Solid rocket boosters for shuttle Endeavour exhibit capped with nose cones (Image Credit: Space.com)
The work to stand up two rockets for the launchpad-like exhibit of NASA’s retired space shuttle Endeavour has been capped — literally and figuratively — with the addition of two nose cones.
As the California Science Center prepares to take Endeavour off public display for the next few years, the first major components for the orbiter’s vertical exhibit are now complete at the construction site for the new Samuel Oschin Air and Space Center in Los Angeles. Just one month after crane operators hoisted into place the large segments for the two solid rocket boosters (SRBs), they were back in motion this week topping off the towering rockets with the forward assemblies.

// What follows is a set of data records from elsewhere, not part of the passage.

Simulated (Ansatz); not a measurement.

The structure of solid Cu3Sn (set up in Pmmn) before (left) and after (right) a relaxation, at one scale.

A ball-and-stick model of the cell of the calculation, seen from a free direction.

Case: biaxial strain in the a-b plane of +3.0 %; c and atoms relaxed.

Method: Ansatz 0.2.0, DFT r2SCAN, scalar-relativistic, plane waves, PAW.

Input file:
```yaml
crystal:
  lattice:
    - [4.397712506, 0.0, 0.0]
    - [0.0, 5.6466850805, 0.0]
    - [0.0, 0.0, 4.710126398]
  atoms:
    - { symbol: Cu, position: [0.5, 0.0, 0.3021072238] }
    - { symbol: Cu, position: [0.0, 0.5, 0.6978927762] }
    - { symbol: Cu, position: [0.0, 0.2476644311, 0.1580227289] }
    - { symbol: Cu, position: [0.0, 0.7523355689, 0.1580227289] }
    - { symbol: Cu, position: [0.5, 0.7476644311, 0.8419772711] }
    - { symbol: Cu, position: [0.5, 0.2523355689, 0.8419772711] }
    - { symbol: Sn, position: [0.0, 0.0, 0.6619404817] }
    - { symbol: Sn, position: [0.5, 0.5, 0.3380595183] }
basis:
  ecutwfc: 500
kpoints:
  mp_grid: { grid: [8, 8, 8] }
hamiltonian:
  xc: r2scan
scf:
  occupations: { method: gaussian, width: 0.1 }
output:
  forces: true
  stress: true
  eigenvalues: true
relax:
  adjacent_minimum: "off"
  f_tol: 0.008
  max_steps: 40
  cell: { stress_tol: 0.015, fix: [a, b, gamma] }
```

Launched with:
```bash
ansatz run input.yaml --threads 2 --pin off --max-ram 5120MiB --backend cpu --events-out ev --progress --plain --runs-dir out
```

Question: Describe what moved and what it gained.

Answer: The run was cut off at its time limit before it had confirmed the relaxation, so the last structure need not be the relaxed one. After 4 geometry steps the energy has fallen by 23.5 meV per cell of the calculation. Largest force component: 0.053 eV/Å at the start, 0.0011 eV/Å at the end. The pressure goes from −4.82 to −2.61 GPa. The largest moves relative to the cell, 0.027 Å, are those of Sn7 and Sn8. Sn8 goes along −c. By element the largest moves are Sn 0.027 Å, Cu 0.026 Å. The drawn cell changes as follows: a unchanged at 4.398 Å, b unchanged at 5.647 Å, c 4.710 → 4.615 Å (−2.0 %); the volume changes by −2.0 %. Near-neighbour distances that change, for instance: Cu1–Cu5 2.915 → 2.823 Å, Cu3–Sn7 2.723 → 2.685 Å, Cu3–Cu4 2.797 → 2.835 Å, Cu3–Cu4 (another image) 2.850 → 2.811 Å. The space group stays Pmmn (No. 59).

Comprised of a nose cap, frustum, ordnance ring and forward skirt, each 27-foot-tall (8.2-meter), 10,000-pound (4,500-kilogram) assembly was raised from the street and lifted more than 100 feet (30.5 meters) into the air before being lowered onto a booster. Standing atop metal and wood scaffolding, workers then secured the hardware by inserting 195 one-inch-diameter (2.54-centimeter) metal pins.
Related: 2nd rocket booster lifted into place for space shuttle Endeavour LA exhibit
The starboard, or right-side, booster was completed on Monday (Dec. 4), followed by the port, or left-side, rocket on Tuesday (Dec. 5).
In flight, the forward assemblies held the avionics, forward separation motors and drogue and main parachutes for each booster. After falling away from the external tank, the frustums were jettisoned and recovered separately.
The SRBs going on exhibit with Endeavour were assembled from all flight-worthy or previous launched parts as donated by Northrop Grumman and NASA. They were the first major components to be taken vertical as part of the science center’s “Go for Stack” campaign. Early next year, the boosters will be mated with NASA’s last-remaining, built-for-flight space shuttle external tank (ET-94), which has been parked in Exposition Park since 2016.
Endeavour, which has been on horizontal exhibit for the past 11 years, has less than a month left on its current display inside the Samuel Oschin Space Shuttle Pavilion. On Jan. 1, the orbiter’s exhibit will be closed to the public in preparation for its move over to the Oschin Air and Space Center site and, on an upcoming night still to be determined, lifted by two cranes above the new museum’s partially erected walls and onto the attach points on the external tank.
More scaffolding will be then be assembled around the orbiter to protect it and the entire space shuttle stack as work resumes to complete the building over the next few years.